Start a Conversation

This post is more than 5 years old

Solved!

Go to Solution

4647

May 4th, 2017 08:00

Any issues with XtremIO upgrades from 4.0.15-20 to 4.0.15-24?

I am asking because I want to know if anyone else has experienced disruptive upgrades specifically from 4.0.15-20  to 4.0.15-24?

I am trying to figure out if I should be asking the community before proceeding with upgrades. 

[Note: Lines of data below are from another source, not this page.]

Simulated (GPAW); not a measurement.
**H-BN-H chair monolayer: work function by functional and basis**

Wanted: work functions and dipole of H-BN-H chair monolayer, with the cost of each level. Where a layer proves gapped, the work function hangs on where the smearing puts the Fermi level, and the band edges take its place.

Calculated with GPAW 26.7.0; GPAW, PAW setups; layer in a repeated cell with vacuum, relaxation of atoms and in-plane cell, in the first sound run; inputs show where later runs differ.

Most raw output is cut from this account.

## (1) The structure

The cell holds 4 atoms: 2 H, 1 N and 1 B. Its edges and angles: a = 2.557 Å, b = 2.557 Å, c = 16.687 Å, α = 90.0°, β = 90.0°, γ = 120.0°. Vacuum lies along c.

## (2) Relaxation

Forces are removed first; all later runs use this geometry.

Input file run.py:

I have a support case open and I am sure DELL/EMC will have answers soon on what cause the issue, but I would like to avoid issues when it comes to affecting production.

June 27th, 2017 07:00

The XtremIO upgrade went well last week, All AIX servers involved stayed up.  Successful NDU! The fix is below. Customer Upgrade Preparation Guide - XtremIO  EMC added the below line. * Is using AIX, please review KB491002 prior to NDU. KB491002 Referenced the IBM fix. * Apply the IBM Authorized Program Analysis Report (APAR) mentioned in IBM IV84862 - Improve Handling of Aborted Commands on the host side. Note the fix has been rolled into a service pack.  My AIX systems that made it through the Successful NDU were running the below AIX OS level. # oslevel -s 7100-04-03-1642

727 Posts

May 8th, 2017 08:00

4.0.15-20 to 4.0.15-24 is an NDU (non disruptive upgrade) process. Dell EMC Support will run pre-upgrade checks in your environment to make sure we are aware of any potential issues before the NDU process starts.

May 8th, 2017 09:00

Hi,

We have got this upgrade done (same versions) as there was an advisory recommending upgrade. We didn't faced any issues. Maybe EMC can suggest more on this.

May 8th, 2017 09:00

Thank you, the above is great news, glad to hear your upgrade went smoothly.

May 8th, 2017 09:00


Avi, thank you for your comment, and yes my earlier updates were NDU, but the 4.0.15-20 to 4.0.15-24 was NOT a NDU.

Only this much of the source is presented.